**Magnitude of Acceleration:**

To find the magnitude of the bullet's acceleration, we can use the kinematic equation:

\[v^2 = u^2 + 2as\]

Where:
- \(v\) is the final velocity (0 m/s, since the bullet stops)
- \(u\) is the initial velocity (150 m/s)
- \(a\) is the acceleration (unknown)
- \(s\) is the distance traveled before stopping (3.5 cm or 0.035 m)

Rearranging the equation to solve for acceleration, we have:

\[a = \frac{{v^2 - u^2}}{{2s}}\]

Substituting the given values, we have:

\[a = \frac{{0^2 - 150^2}}{{2 \times 0.035}}\]

Simplifying the equation:

\[a = \frac{{-150^2}}{{0.07}}\]

Calculating the result:

\[a \approx -107142.857 \, \text{m/s}^2\]

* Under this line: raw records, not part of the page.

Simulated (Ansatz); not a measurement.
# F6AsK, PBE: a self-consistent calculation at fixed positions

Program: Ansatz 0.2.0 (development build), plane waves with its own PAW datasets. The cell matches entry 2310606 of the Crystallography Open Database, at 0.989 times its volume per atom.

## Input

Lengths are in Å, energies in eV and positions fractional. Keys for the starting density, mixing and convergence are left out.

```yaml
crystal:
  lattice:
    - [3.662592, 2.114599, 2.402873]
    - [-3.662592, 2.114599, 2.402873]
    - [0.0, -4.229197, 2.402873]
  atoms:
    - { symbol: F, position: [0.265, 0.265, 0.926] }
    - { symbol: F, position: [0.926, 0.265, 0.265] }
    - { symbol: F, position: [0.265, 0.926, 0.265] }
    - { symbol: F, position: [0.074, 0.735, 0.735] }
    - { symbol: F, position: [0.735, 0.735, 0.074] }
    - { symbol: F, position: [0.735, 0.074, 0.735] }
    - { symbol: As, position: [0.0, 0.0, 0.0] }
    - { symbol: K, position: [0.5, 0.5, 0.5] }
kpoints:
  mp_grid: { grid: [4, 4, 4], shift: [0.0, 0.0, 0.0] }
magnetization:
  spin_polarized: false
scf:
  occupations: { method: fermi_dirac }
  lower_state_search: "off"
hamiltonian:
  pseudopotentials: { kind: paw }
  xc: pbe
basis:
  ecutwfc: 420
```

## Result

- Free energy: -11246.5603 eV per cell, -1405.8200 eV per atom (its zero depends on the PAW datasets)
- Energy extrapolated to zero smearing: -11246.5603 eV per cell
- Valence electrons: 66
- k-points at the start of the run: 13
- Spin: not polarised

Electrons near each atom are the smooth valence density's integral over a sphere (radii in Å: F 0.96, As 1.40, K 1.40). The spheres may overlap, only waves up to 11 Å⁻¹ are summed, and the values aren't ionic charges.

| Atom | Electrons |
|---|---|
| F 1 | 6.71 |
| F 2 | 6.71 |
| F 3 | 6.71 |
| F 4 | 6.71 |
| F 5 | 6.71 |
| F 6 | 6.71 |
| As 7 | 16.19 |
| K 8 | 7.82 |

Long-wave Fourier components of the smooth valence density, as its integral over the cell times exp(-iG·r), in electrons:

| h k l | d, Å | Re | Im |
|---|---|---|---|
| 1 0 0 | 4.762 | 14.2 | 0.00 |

Since the bullet is decelerating (slowing down), the acceleration has a negative sign.

**Time Taken to Stop:**

To find the time taken for the bullet to stop, we can use the equation:

\[v = u + at\]

Where:
- \(v\) is the final velocity (0 m/s)
- \(u\) is the initial velocity (150 m/s)
- \(a\) is the acceleration (-107142.857 m/s^2)
- \(t\) is the time taken (unknown)

Rearranging the equation to solve for time, we have:

\[t = \frac{{v - u}}{{a}}\]

Substituting the given values, we have:

\[t = \frac{{0 - 150}}{{-107142.857}}\]

Simplifying the equation:

\[t = \frac{{-150}}{{-107142.857}}\]

Calculating the result:

\[t \approx 0.001401 \, \text{s}\]

Therefore, it takes approximately 0.001401 seconds for the bullet to stop.

In summary, the magnitude of the bullet's acceleration is approximately 107142.857 m/s^2 (negative sign indicates deceleration), and it takes approximately 0.001401 seconds for the bullet to stop moving.